Next, I needed to select the platform. VMWare’s ESXi would have been decent for the project I am working on. The people I am working with already have a recent VMWare deployment they have invested in, so they will not be dropping VMWare for at least a couple of years. But with the recent Broadcom purchase of VMWare, ESXi no longer comes in a free version and the minimum buy-in for vSphere is impractical for a homelab. VMWare Workstation would require a GUI-based OS to be running in addition to the hypervisor software, which is going to eat up the available resources on a lightweight homelab server. So I first opted to try out OpenStack, which I had not used for a couple iterations of its development.

Installation of OpenStack following the official Canonical OpenStack Installation on Ubuntu documentation works in a pretty straightforward manner. But it is kind of a slow process to install. OpenStack is designed to run on multiple physical machines. The single-node variant builds the system using containers. It uses 23 if I recall correctly. My little homelab server chugged away on that for about an hour, but eventually everything came up. The web GUI worked out of the box, but was extremely sluggish, taking several seconds to load every page. After reading some documentation and user forums, there were various performance tweaks I could try. But this system was creating a moderate CPU load out of the box, with no VMs running. This was not going to work for my lightweight homelab.

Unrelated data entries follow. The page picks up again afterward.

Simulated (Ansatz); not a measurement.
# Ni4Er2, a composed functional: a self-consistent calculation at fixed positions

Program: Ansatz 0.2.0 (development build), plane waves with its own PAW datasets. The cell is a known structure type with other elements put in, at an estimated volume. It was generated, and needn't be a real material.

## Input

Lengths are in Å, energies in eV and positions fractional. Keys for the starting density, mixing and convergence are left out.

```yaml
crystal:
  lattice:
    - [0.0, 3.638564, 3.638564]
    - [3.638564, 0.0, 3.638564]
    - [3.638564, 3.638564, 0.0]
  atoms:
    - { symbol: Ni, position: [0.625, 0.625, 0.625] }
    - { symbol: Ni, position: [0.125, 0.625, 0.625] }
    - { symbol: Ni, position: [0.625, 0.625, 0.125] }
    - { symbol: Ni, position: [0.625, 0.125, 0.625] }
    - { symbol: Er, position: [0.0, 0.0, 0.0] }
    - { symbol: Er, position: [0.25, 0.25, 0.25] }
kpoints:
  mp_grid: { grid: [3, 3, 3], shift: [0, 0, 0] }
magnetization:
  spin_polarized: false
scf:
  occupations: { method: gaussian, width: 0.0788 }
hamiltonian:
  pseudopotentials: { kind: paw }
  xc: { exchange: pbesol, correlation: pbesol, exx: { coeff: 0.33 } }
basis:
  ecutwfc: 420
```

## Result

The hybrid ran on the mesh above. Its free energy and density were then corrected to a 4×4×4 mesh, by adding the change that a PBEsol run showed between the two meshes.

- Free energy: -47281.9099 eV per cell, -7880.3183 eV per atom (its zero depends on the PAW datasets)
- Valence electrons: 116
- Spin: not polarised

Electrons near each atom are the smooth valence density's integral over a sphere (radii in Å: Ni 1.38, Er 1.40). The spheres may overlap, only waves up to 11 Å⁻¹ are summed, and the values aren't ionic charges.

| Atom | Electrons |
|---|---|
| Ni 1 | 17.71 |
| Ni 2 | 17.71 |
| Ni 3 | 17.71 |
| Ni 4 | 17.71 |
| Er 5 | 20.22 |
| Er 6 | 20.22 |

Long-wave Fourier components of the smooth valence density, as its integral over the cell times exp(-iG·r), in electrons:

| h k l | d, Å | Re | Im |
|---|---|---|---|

Next, I turned to Proxmox. I had used Proxmox setup by others in the past, but never ran my own Proxmox install. The installation was straightforward using the official Proxmox Documentation. Installation was quick, typical of a Debian-based install. Within a few minutes, I was at the web GUI login page. But, I had to login as an actual root user. Logging into root on a web GUI was troubling to me. Debian and derivatives have disabled root login by default for several versions, and it has been a recommended practice for many years before that. Despite that, many systems require elevated privileges during setup, and then guide you through securing the system. Not Proxmox. The documentation does not even offer guidance on setting up non-root users and securing the system. Performance was better than OpenStack, but the system still showed a fair amount of load for an idle hypervisor, and a significant number of services were running that I would not need any time soon. Rather than spending a lot of time figuring out how to configure my shiny new Proxmox box, I figured maybe I should try something else.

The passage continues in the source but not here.